I KNOW it doesn't pay to get too concerned about losing pre-season friendlies, but getting thumped 4-1 is never easy to swallow.

Last night Villarreal put a pretty strong-looking Spurs side to the sword in a 4-1 thrashing, due in no small part to their diminutive Italian-American-whatever striker Giuseppe Rossi.

The wee net-botherer's hat-trick put the game beyond Spurs and it was a little worrying to see our senior players looking so sluggish.

Wholesale changes were made at half-time and the subsequent performance was a great improvement, but the game was already lost long before the 90 minutes were up.

By Monday this will have all been forgotten but surely these are the kinds of sides we need to beat if we're going to give a good account of ourselves in Europe next season.

The side take on Portuguese outfit Benfica on Tuesday and hopefully they can net a few goals to get the confidence levels up as the new season fast approaches.

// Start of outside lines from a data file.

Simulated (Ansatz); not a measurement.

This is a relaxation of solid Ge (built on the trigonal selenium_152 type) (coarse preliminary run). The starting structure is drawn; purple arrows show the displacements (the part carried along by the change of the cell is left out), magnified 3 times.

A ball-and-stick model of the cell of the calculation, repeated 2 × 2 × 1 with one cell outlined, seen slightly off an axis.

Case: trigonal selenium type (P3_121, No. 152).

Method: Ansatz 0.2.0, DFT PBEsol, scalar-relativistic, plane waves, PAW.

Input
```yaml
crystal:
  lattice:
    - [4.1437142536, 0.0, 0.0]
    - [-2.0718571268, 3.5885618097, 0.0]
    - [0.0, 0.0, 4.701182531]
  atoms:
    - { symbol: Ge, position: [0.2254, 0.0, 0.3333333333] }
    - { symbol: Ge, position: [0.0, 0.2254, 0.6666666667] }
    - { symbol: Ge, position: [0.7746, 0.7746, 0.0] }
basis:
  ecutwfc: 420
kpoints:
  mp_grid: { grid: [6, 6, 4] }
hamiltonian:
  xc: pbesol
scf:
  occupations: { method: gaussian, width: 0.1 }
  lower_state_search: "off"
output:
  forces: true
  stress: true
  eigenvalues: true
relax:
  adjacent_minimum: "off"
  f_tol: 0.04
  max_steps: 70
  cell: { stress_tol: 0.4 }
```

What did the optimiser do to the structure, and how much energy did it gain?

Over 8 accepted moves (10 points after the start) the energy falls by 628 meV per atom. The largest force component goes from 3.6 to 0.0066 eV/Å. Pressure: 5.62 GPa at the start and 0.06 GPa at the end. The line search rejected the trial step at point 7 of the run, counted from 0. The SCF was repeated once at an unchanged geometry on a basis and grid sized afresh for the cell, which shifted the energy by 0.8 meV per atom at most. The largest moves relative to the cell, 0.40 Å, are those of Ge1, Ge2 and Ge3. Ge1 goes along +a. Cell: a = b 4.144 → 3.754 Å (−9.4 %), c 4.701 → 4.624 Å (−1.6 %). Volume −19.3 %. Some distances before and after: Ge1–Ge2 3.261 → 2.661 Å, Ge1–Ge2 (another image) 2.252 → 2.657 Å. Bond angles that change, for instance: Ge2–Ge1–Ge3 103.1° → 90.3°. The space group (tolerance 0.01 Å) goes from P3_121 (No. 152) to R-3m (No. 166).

Meanwhile, Harry has defended his pursuit of Scott Parker, after the West Ham bosses had a bit of a paddy about our manager trying to 'unsettle' the midfield enforcer.

Well boo-hoo. These are grown men we're talking about here, not children.

Surely we aren't to believe that a grown man that trousers millions of pounds each year for playing a sport he loves, who is capable of stepping out in front of thousands sweaty, beery football fans baying for his blood each week, could be given sleepless nights by another, well-respected manager expressing how much he'd like to bring him to his club.

Professional footballers are not nervous wrecks, or fragile individuals whose self-assurance plummets at the merest knock.

The chairman of that particular club should stop moaning about Harry's conduct and concentrate on keeping all those promises they set out to fans when they first rode up in their chauffeur-driven Rolls Royces.